Stargazers, grab a blanket and go outside, the first meteor shower of Fall is set to peak tonight. The Draconids lasts from around October 6-10 every year, but your best chance to catch a shooting star in action is to go outside and look up tonight.
The Draconids may not be the most spectacular celestial sparkle of the year, with an expected five to 10 meteors an hour, but it is one of the most convenient to watch, which makes it enticing.
Meteors are known as shooting stars due to the flashes of light caused by the pieces of dust and rock – some as small as a grain of sand – burning up in the atmosphere as Earth moves through a comet's tail. Meteor peaks are when we move through the greatest number of particles in a comet stream, creating the lightest, brightest, and most abundant shooting stars.
Most showers are best seen in the hours before dawn, however, the Draconids are most visible in the evening because the constellation they appear to radiate from – Draco – is highest in the sky at nightfall. Fortunately, the thin waxing crescent Moon sets before nightfall so will not hinder any viewing.

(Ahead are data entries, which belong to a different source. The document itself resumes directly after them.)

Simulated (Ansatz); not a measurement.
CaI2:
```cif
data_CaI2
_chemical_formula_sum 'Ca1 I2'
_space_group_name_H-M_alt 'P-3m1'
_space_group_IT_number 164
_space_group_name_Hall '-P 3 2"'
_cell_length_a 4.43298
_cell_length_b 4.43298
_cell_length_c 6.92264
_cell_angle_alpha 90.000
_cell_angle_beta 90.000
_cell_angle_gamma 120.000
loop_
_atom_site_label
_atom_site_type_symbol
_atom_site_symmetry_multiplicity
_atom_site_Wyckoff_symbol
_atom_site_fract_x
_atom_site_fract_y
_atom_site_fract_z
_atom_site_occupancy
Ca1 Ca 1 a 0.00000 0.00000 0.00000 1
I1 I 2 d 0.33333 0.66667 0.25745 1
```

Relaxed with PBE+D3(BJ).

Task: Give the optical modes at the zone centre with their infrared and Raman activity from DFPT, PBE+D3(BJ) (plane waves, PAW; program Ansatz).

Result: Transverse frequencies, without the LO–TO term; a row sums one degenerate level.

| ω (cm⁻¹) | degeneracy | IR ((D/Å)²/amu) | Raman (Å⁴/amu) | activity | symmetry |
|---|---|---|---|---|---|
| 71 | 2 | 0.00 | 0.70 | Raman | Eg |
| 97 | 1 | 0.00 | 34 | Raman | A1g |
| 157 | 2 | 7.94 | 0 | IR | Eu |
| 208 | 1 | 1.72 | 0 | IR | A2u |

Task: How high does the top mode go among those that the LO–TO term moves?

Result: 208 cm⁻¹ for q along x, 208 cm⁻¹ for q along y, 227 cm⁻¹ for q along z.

Although meteor showers are named for the constellation they seem to appear from, in reality, they appear from all directions in the sky so you don't need to look in any particular direction – just up.
The Draconids are a group of (relatively) slow-moving meteors that follow on the tail of the comet 21P/Giacobini-Zinner. They move at 64,000 kilometers (40,000 miles) an hour, which seems incredibly fast but is actually fairly slow in meteor terms. This means the meteors are faint and frequently burn out before they have the chance to reach the Earth's atmosphere. Only the very largest generate enough heat to make them visible to the human eye.
They are also quite a young shower, only observed for the first time less than a century ago. Most displays tend to produce five or so meteors an hour but in 1933 and 1946, the showers were especially spectacular and spectators reported seeing up to several thousands of meteors per hour. In 2011, around 600 shooting stars an hour were observed.
Unfortunately, we shouldn't expect a repeat of 1933, 1946, or 2011 – astronomers predict storms of roughly five to 10 meteors an hour. But if you don't want to wait up until the early hours, or have young star gazing enthusiasts with you, this is the perfect shower.
Don't worry if this one fails to ignite. The Orionids will peak in late October followed by the Southern Taurids, Northern Taurids, and Leonids in November.